Macedonia conservatives claim double victory

SKOPJE, Macedonia (AP) — Macedonia's ruling conservatives claimed a landslide victory late Sunday in parliamentary and presidential elections, but the center-left opposition denounced what it called distorting interference in the democratic process by the ruling party and said it won't recognize the results.

With 53 percent of the votes in the parliamentary election counted, the conservatives, in power since 2006, lead with 42.31 percent, while the Social Democrat-led leftist has 22.86 percent, according to the State Election Commission web site.

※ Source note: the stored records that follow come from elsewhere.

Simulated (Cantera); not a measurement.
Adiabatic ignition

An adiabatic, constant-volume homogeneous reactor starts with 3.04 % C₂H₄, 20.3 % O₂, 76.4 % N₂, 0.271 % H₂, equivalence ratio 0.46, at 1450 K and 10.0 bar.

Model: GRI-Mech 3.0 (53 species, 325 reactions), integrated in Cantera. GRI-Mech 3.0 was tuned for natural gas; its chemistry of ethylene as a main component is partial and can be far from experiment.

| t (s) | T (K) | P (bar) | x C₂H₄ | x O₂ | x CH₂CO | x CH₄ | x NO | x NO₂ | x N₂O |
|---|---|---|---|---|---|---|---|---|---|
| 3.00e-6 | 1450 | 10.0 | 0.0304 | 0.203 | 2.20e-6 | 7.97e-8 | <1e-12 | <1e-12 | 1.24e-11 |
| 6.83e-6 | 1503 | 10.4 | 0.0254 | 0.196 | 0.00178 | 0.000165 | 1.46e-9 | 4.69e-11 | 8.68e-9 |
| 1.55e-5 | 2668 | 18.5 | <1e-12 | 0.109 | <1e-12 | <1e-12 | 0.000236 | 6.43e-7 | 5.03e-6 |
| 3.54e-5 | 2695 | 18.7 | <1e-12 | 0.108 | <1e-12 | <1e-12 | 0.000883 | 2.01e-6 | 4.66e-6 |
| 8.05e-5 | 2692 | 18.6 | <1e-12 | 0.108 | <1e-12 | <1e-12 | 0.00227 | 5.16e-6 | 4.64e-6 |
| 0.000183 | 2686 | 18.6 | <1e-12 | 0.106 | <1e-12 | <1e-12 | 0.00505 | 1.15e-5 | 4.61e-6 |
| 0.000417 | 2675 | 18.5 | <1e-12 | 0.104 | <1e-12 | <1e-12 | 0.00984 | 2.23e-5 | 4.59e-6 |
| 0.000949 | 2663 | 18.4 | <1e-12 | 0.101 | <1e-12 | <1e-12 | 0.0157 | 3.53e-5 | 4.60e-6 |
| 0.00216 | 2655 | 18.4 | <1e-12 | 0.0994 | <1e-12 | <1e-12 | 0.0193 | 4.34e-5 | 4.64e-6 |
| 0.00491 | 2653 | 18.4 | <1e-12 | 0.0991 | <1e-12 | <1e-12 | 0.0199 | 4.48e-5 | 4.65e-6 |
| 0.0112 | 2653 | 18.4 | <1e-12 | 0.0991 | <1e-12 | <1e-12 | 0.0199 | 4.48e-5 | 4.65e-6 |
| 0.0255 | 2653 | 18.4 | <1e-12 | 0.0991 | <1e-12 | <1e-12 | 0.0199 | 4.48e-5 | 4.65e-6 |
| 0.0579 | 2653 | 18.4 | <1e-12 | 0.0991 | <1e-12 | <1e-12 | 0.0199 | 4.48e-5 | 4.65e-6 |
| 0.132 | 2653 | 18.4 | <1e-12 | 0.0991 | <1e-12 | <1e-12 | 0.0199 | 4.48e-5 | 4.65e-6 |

"The country is in safe hands. Nikola Gruevski remains the prime minister. Gjorge Ivanov remains the president. This is a victory for VMRO and the coalition 'For a better Macedonia,'" Vlatko Gjorcev, a senior official of the ruling conservative VMRO-DPMNE party told a throng of cheering supporters at the party's headquarters late on Sunday.

The ethnic Albanian Democratic Union for Integrations, or DUI, the conservatives' partner in the outgoing government, is credited with 16.40 percent, while their main rival, the Democratic Party of Albanians, has 7.12 percent.

Turnout was 60.93 percent.

In the election for the largely ceremonial office of the president, the conservative-backed incumbent, Gjorge Ivanov, lead with 56.88 percent while his Social-democrat rival Stevo Pendarovski had 38.60 percent, with 58 percent of the cast ballots counted. The turn-out for the presidential runoff is 50.60 percent, reflecting an abstention by the ethnic Albanians, who comprise about a quarter of Macedonia's population of 2.1 million.

Social Democrat leader Zoran Zaev claimed shortly after polls closed that Prime Minister Nikola Gruevski's conservative government had unfairly used state resources to influence the campaign for his own re-election and that of his political ally, Ivanov.

He has accused the ruling conservatives of "systematic abuse of the whole state system for their party interests, enormous pressure on civil servants, intimidation of the owners of (privately owned) companies and impudent misuse of the state broadcaster and most of the private media". He said civil servants were pressured to vote for the ruling conservatives or face losing their jobs.

"The government has once again usurped the democratic rights of citizens," Zaev said, calling for an "immediate establishment of (a) technical government that will conduct parliamentary and presidential elections."

It wasn't immediately clear what effect Zaev's statement would have.

Gruevski's ruling conservative VMRO-DPMNE immediately rejected the opposition claims, saying "Macedonia has had the most peaceful and democratic elections ever." Senior VMRO official Antonio Milososki accused the opposition of "manipulation" and "provoking incidents."

Nearly 1.8 million voters were eligible to cast ballots at more than 3,500 polling stations.

Gruevski is hoping for an outright majority for his party in the 123-member parliament.

There were indications the ethnic Albanian minority had, as in the first round, largely boycotted the presidential vote. Ethnic Albanians make up a quarter of Macedonia's 2.1 million people.